For anyone who’s answered an email or text from a project team member on a weekend (and that’s just about all of us), it comes as no surprise that digitization has profoundly disrupted the way we work. However, this “new normal” of always-on, instantaneous communication among networks of teams is now dovetailing with another force that is equally as disruptive: a changing workforce, led by increasing numbers of Millennials. Together, these forces are impacting the service delivery landscape and calling upon the HR shared services organization to engage with employees via digital tools, often in entirely new ways.

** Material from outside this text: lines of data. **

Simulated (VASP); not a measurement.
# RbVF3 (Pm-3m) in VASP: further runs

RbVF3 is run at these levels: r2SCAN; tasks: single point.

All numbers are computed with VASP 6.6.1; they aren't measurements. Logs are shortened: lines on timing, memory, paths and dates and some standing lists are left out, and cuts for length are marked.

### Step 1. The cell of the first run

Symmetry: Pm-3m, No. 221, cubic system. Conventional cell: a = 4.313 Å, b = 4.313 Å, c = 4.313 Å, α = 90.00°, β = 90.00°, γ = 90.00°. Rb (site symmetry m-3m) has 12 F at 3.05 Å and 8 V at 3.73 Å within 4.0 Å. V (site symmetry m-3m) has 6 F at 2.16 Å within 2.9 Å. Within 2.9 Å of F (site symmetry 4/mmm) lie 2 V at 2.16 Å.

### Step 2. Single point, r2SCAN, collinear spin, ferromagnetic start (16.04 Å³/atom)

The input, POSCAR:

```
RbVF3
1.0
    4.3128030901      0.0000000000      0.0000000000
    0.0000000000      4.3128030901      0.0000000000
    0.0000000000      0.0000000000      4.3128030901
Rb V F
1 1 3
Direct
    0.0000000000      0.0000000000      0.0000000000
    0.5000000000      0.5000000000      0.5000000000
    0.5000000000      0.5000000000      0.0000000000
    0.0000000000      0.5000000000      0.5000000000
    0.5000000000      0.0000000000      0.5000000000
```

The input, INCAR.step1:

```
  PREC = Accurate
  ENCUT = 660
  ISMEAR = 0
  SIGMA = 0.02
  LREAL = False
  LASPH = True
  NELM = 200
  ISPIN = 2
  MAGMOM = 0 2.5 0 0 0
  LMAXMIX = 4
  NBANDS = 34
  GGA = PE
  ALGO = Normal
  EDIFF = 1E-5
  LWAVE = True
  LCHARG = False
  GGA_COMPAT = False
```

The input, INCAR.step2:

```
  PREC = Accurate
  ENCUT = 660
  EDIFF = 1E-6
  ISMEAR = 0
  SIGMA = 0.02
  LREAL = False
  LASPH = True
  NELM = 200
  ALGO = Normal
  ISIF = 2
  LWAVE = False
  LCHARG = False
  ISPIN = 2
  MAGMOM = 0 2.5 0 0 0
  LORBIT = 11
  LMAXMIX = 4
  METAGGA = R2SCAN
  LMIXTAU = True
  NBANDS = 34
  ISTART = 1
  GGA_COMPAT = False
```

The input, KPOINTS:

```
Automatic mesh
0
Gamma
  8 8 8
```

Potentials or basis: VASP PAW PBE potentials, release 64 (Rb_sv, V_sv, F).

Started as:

A digital employee experience is no longer optional; it’s a necessary survival skill for those seeking to attract, retain, and facilitate engagement with the next-generation workforce. At a recent Deloitte workshop, we explored what makes Millennials different, (backed by the findings of the 2016 Deloitte Millennial Survey), along with strategies for meeting their elevated expectations. Among the characteristics put forth at the event, Millennials:
- Are digitally native, and, by and large, they would rather use their phones for text or email than talk to people
- Expect “consumer-grade” experiences
- Tend to shun purely financial motivations, as they feel employee satisfaction and treating people well are the most important values in terms of long-term business success
- Crave leadership opportunities, with only 28 percent of the respondents in the Deloitte Millennial Survey believing their organizations make full use of their skills
- Expect to have mentors bring them up in the firm
- May have little, if any, loyalty to companies and may leave quickly if they believe their leadership skills are not being developed or if the company puts financial performance above everything else
So, what does this mean for HR shared services? Nearly every company today, but especially those in traditional industries such as mining, manufacturing, and energy & resources, must find a way to replace growing numbers of retirees by attracting Millennials and elevating them to leadership roles quickly. This path toward reinvigorating the workforce by engaging Millennials runs directly through HR.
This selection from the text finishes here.